Re: [PATCH 4/7] ovl: add infrastructure for intercepting file ops

From: Amir Goldstein
Date: Fri Nov 25 2016 - 00:23:09 EST


On Thu, Nov 24, 2016 at 4:08 PM, Amir Goldstein <amir73il@xxxxxxxxx> wrote:
> On Thu, Nov 24, 2016 at 3:51 PM, Miklos Szeredi <miklos@xxxxxxxxxx> wrote:
>> On Thu, Nov 24, 2016 at 2:12 PM, Amir Goldstein <amir73il@xxxxxxxxx> wrote:
>>> On Thu, Nov 24, 2016 at 2:03 PM, Miklos Szeredi <miklos@xxxxxxxxxx> wrote:
>>>> On Thu, Nov 24, 2016 at 12:52 PM, Amir Goldstein <amir73il@xxxxxxxxx> wrote:
>>>>> On Thu, Nov 24, 2016 at 12:55 PM, Miklos Szeredi <mszeredi@xxxxxxxxxx> wrote:
>>>>
>>>>>> + /*
>>>>>> + * These should be intercepted, but they are very unlikely to be
>>>>>> + * a problem in practice. Leave them alone for now.
>>>>>
>>>>> It could also be handled in vfs helpers.
>>>>> Since these ops all start with establishing that src and dest are on
>>>>> the same sb,
>>>>> then the cost of copy up of src is the cost of clone_file_range from
>>>>> lower to upper,
>>>>> so it is probably worth to copy up src and leave those fops alone.
>>>>>
>>>>>> + */
>>>>>> + ofop->fops.copy_file_range = orig->copy_file_range;
>>>>>> + ofop->fops.clone_file_range = orig->clone_file_range;
>>>>>> + ofop->fops.dedupe_file_range = orig->dedupe_file_range;
>>>>
>>>> Not sure I understand. Why should we copy up src? Copy up is the
>>>> problem not the solution.
>>>>
>>>
>>> Maybe the idea is ill conceived, but the reasoning is:
>>> To avoid the corner case of cloning from a stale lower src,
>>> call d_real() in vfs helpers to always copy up src before cloning from it
>>> and pass the correct file onwards.
>>
>> Which correct file? src is still the wrong one after calling d_real.
>> We need to clone-open src, just like we do in ovl_read_iter to get the
>> correct file. But then what's the use of copying it up beforehand?
>>
>> We could move the whole logic into the vfs, but I don't really see the point.
>>

Here is a relevant use case (creating several clones),
although not directly related to ro/rw inconsistency, which
justified putting the logic in vfs.

X is a file in lower
lower is different fs then upper
upper supports clone/dedup/copy_range

for i in `seq 1 100`; do cp --reflink=auto X X${i}; done

With current code the src and destination files are on the same
mount (test in ioctl_file_clone), but not on the same sb (test in
vfs_clone_file_range), so cp will fall back to 100 expensive data copies.

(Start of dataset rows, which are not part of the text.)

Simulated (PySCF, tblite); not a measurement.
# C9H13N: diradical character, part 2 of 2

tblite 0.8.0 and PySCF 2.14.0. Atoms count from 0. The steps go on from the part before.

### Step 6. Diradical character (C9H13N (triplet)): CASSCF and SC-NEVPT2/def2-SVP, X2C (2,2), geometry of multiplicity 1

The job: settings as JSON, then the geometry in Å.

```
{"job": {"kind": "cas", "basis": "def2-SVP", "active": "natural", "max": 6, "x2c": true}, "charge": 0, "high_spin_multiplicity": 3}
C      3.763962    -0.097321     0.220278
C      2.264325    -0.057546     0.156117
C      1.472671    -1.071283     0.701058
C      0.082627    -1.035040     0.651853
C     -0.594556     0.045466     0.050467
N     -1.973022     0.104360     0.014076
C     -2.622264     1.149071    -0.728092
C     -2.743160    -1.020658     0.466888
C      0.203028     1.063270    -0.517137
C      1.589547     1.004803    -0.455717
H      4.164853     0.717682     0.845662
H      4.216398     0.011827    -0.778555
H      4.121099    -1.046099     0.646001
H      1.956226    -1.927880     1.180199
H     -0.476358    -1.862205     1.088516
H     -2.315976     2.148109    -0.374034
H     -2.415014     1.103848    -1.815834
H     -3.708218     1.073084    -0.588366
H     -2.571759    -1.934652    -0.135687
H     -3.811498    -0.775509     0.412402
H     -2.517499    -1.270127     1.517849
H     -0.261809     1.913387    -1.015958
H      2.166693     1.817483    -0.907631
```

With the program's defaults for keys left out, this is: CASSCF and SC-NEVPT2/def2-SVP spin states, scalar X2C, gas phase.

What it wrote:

*If* instead we d_real() and clone-open src in start of vfs_clone_file_range
*after* verifying the dest file ops support clone, then we will get only one
expensive copy up and 100 cheap clones, so its a big win.

And for the case of src and dst inodes already on the same sb, we can
skip d_real() to avoid possible unneeded copy up, although a clone up
is going to be cheap anyway.

The so called worst case is that this was a one time clone (to X1),
but the cost in this case is not huge - 1 data copy up of X and 1 clone
X->X1 instead of just 1 data copy X->X1, so the difference is negligible.

Now it's true that this is heuristic, but arguably a good one.

Amir.